The following outlines the steps I've followed to get get Scala and Apache Spark installed on my Mac. This allows me to play with Apache Spark on my laptop (single node) before deploying my code to a multi-node cluster.
1. Install Homebrew
Homebrew seems to be the standard for installing anything on a Mac. To install
Homebrew run
/usr/bin/ruby -e "$(curl -fsSL https://raw.githubusercontent.com/Homebrew/install/master/install)"
When prompted enter your system/OS password to allow the install to proceed.
2. Install xcode-select (if needed)
You may have xcode-select already installed. This tool allows you to install the languages using command line.
xcode-select --install
If it already installed then nothing will happen and you will get the following message.
xcode-select: error: command line tools are already installed, use "Software Update" to install updates
3. Install Scala
[If you haven't installed Java then you need to also do this.]
Use Homebrew to install scala.
brew install scala
4. Install Apache Spark
Now to install Apache Spark.
brew install apache-spark
5. Start Spark
Now you can start the Apache Spark shell.
spark-shell
6. Hello-World and Reading a file
The traditional Hello-World example.
scala> val helloWorld = "Hello-World"
helloWorld: String = Hello-World
or
scala> println("Hello World")
Hello World
What is my current working directory.
scala> val whereami = System.getProperty("user.dir")
whereami: String = /Users/brendan.tierney
Read and process a file.
scala> val lines = sc.textFile("docker_ora_db.txt")

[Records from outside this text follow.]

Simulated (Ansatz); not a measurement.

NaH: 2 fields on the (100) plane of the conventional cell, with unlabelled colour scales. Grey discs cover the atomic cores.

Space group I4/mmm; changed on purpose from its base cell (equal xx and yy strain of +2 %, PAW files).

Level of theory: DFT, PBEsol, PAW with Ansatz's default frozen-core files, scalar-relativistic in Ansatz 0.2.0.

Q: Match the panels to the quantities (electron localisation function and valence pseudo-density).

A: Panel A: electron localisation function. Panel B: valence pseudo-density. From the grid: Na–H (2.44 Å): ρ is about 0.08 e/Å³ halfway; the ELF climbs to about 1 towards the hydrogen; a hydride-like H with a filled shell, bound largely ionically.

lines: org.apache.spark.rdd.RDD[String] = docker_ora_db.txt MapPartitionsRDD[3] at textFile at :24
scala> lines.count()
res6: Long = 36
scala> lines.foreach(println)
####################################################################
## Specify the basic DB parameters
## Copyright(c) Oracle Corporation 1998,2016. All rights reserved.##
## ##
##------------------------------------------------------------------
## Docker OL7 db12c dat file ##
## ##
## db sid (name)
####################################################################
## default : ORCL
## cannot be longer than 8 characters
##------------------------------------------------------------------
...
There will be a lot more on how to use Spark and how to use Spark with Oracle (all their big data stuff) over the coming months.
[I've been busy for the past few months working on this stuff, EU GDPR issues relating to machine learning, and other things. I'll be sharing some what I've been working on and learning in blog posts over the coming weeks]